Hungarian sludge disaster darkens mood
KOLONTAR, Hungary - The disaster that buried three Hungarian villages in caustic red sludge last week is deepening the gloom of a country gripped by recession, polarization and the near-ubiquitous feeling that its people are doomed to be victims of calamity.
Gyoergy Hoffmann, a coal miner in Ajka, a city near the spill, called it "just the latest stroke of fate" for a country dominated for centuries by foreign powers - first the Turks, then the Austrians and finally the Soviets, who turned the country into the communist bloc's main producer of alumina.
For decades, Hungary made the aluminum ingredient and shipped it to Russia, which sold the metal back to Hungary and other Soviet bloc nations at world market prices.
Swept by euphoria and national unity after the collapse of communism, Hungary considered itself ahead of its neighbors in cleaning up the environmental sins of the Soviet era. Rusting, polluted factories and abandoned garbage dumps, once common along Hungary's back roads, have become a rare sight.

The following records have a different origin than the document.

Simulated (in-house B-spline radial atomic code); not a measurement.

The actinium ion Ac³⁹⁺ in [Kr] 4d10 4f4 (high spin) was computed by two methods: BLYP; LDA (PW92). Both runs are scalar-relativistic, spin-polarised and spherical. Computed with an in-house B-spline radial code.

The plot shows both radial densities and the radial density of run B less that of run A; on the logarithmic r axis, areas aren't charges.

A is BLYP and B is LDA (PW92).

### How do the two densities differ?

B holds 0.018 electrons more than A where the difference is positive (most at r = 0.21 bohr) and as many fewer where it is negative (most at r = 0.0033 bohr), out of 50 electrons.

But alumina plants remained active, including the factory outside the village of Kolontar, where the rupture of a wall holding waste sludge dumped as much as 184 million gallons of highly polluted water and mud onto three villages in about an hour Monday. At least seven people were killed by the caustic muck and hundreds were injured.
Hungary's prime minister said Saturday that the cracking wall of the reservoir could collapse at any moment and send a new wave of caustic red sludge into the devastated towns.
Environmental groups, meanwhile, are warning of other potential disasters, among them seven storage ponds about 60 miles northwest of Budapest that hold 12 million tons of sludge accumulated since 1945 - more than 10 times the amount that spilled last week. "If the gates break there, much of Hungary's drinking water would be endangered," says WWF official Martin Geiger.
Such worries add to the burdens of a people whose national psyche has been formed by centuries of foreign domination, internal turmoil and economic hardships.
"There have been too many national cataclysms for Hungarians to be able to overcome their pessimism," says sociology professor Antal Bohm. "This catastrophe is simply one more in the series."
Some of the recent gloom is understandable. Hungary's economy contracted by almost 7 percent last year and the country has been forced to draw on about two-thirds of a lifeline of 20 billion euros - nearly $28 billion - thrown by the European Union, the International Monetary Fund and the World Bank two years ago.
Nearly 2 million people are groaning under growing debt as the strong Swiss franc makes their loans in that currency insupportable. Hungarian households' foreign currency loans equaled 26.2 billion euros - $36.46 billion at the end of June, with nearly 80 percent in Swiss francs, says the National Bank of Hungary. Of the 1.8 million people with such loans, 400,000 are behind on their payments - with 100,000 in arrears by three months or more.